Darren Lehmann admits the Australian team failed against Indian bowlers earlier this year. With The Ashes starting Wednesday, he now wants batsmen to stand up and hit centuries to ease pressure on bowlers.
Australia coach Darren Lehmann wants his batsmen to learn from mistakes made against India earlier this year, ahead of The Ashes starting July 10.
Story first published on: Sunday, 07 July 2013 09:33
Speaking to mediapersons on Saturday, Lehmann - appointed as head coach in place of Mickey Arthur on June 24 - admitted that batsmen had failed against spinners in the sub-continent but that the need was to learn and bounce back. " We didn't play Indian spinners well in the sub-continent. Full stop. We have done a lot of work on that and we are not hiding from that," he said. "We got to learn from that experience and that is what we want to bring to the table - how we want to play against certain types of bowlers. From that point of view, we are looking at all batting options." (Also read: England recall Graham Onions for 1st Test)
While a battered and bruised Australian outfit had then lost all four Tests against India, it now seeks to reverse its fortunes and reclaim The Ashes against hosts England. And Lehmann is keeping his cards close to his chest for now. Asked about the team composition, he said that the tourists are close to picking a side but cannot even give out hints. "We are very close to deciding on our side for the 1st Test. And no, I can't tell you who all are in. You look at the opposition and then you pick the best 11. This can be different from Test-to-Test. But for us, it's a case of picking the best side," he said.

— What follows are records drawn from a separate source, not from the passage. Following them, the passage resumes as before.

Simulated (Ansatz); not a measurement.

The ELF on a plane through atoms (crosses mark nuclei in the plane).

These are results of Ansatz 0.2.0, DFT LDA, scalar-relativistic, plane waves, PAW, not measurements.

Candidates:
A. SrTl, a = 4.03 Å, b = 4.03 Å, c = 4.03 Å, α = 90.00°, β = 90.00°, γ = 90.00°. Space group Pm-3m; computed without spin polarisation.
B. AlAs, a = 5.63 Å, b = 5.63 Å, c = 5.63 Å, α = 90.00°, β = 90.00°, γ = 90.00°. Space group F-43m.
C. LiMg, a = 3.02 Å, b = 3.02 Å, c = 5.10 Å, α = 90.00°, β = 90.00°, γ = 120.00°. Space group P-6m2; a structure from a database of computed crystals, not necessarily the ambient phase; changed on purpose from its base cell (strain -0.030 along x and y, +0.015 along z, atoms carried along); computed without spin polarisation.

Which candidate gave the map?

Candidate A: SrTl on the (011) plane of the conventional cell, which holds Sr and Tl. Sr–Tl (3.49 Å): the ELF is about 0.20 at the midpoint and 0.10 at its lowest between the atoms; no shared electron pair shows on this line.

A clear objective that Lehmann did mention though was getting centuries from batsmen through the course of The Ashes. "We obviously want a hundred every game. Two, perhaps even three (in an innings) would be great. I do not think we have made many hundreds as a batting unit in a long period of time. We, as a team, need to make a lot of hundreds and that will make the job of our bowlers a lot easier."